Call of Duty: Why I Love it
Call of Duty: Ghosts

There's a canon of videogames that we're happy to talk about as art, games like Gone Home, BioShock and Passage. What all these games have in common is an ability, or propensity, to achieve artistic things through means unique to videogaming as a form. Gone Home and BioShock for example tell a story through player interaction - the more players engage with those games, and explore their mechanics and levels, the more they glean about their narratives.

We want games to operate on their own terms. If I think about early art films, films like Citizen Kane and Battleship Potemkin, then they are movies that, in some way, exploit the idiosyncrasies of the medium for artistic gain.

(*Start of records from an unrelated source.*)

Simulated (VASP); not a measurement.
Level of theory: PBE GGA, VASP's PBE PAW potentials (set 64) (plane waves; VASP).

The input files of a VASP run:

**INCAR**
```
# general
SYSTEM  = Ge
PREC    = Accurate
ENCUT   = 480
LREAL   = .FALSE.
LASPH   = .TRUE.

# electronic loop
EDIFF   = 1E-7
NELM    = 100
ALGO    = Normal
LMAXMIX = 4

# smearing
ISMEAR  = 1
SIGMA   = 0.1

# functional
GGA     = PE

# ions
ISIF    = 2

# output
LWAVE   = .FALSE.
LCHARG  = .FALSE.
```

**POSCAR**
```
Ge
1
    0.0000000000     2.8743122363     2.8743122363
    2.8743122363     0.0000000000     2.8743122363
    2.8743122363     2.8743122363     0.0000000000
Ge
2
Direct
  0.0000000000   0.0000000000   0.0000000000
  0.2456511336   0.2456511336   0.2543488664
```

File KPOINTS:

Rather than use dialogue, a hangover from theatre, Citizen Kane explores its characters via the deep focus of the film camera, and objects placed in the background. Potemkin on the other hand is a masterpiece of editing, wherein abstract images are given meaning through their juxtaposition with other images, something that's only achievable with a post-production editing suite.

Art films, and now art games, are exemplary of something that can only be achieved through the chosen medium. The whirling, malleable narrative of BioShock for example could never be possible in cinema.

So this is why, at least in theory, I love Call of Duty.

It's politics are pig ugly. Presumably made by people who've watch too much 24, Call of Duty emblazons the dangerous idea that military intervention is always justifiable. It's also, you might argue, responsible for a kind of homogenising of modern games. Since Modern Warfare went stratospheric, everyone wants to be like CoD, and as a result there's been a ruck of unimaginative war shooters, enough to make you doubt whether AAA games are artistic at all.

But despite these glaring flaws, and smaller ones like shoddy dialogue and repetitive action, Call of Duty remains a perfect example of what videogames, and videogames alone, can achieve.

I liken it the 8-bit classics of the 1980s. If you showed Dig-Dug to someone with no interest in games, thanks to its pixellated graphics and 2D perspective, they could still instantly recognise it as a videogame. Same goes for Call of Duty. It's distinctly "of games".

Wanton indulgence

With all its guns, explosions and flashing point counters, it clearly belongs to the form of videogames. I hate to admit it, but part of what makes games stand out as a cultural form is their ability to be stupid - to be goofy, mindlessly violent and escapist.

Those aren't the finest things games have to offer, and I'm relieved that other developers are experimenting with the higher things games can achieve. But I respect Call of Duty for so wantonly indulging in the peculiarities of the medium, for exploring and exaggerating, with full heart, one aspect of what games can be.

Certainly, Call of Duty has contributed to today's myopic publishing model, where only games that tick certain boxes are allocated big funding. And certainly, it's indefensible as a piece of writing - it has an on-going story where the rich, American men are all good and the poor, brown people are always the enemy.

But Call of Duty continues to plunder gaming's excesses. Interactive killing might be a regrettable aspect of this medium, but at least its an idiosyncrasy - at least its something that videogames alone have contributed to popular culture. In that sense, CoD celebrates games as a form. It's exemplary of what videogames are and what they offer that other media cannot.

I'm not going to end this by saying Call of Duty is art because, well, that would be mental. But it certainly has something - it does things that only games can do. And that, I think, is worth noting.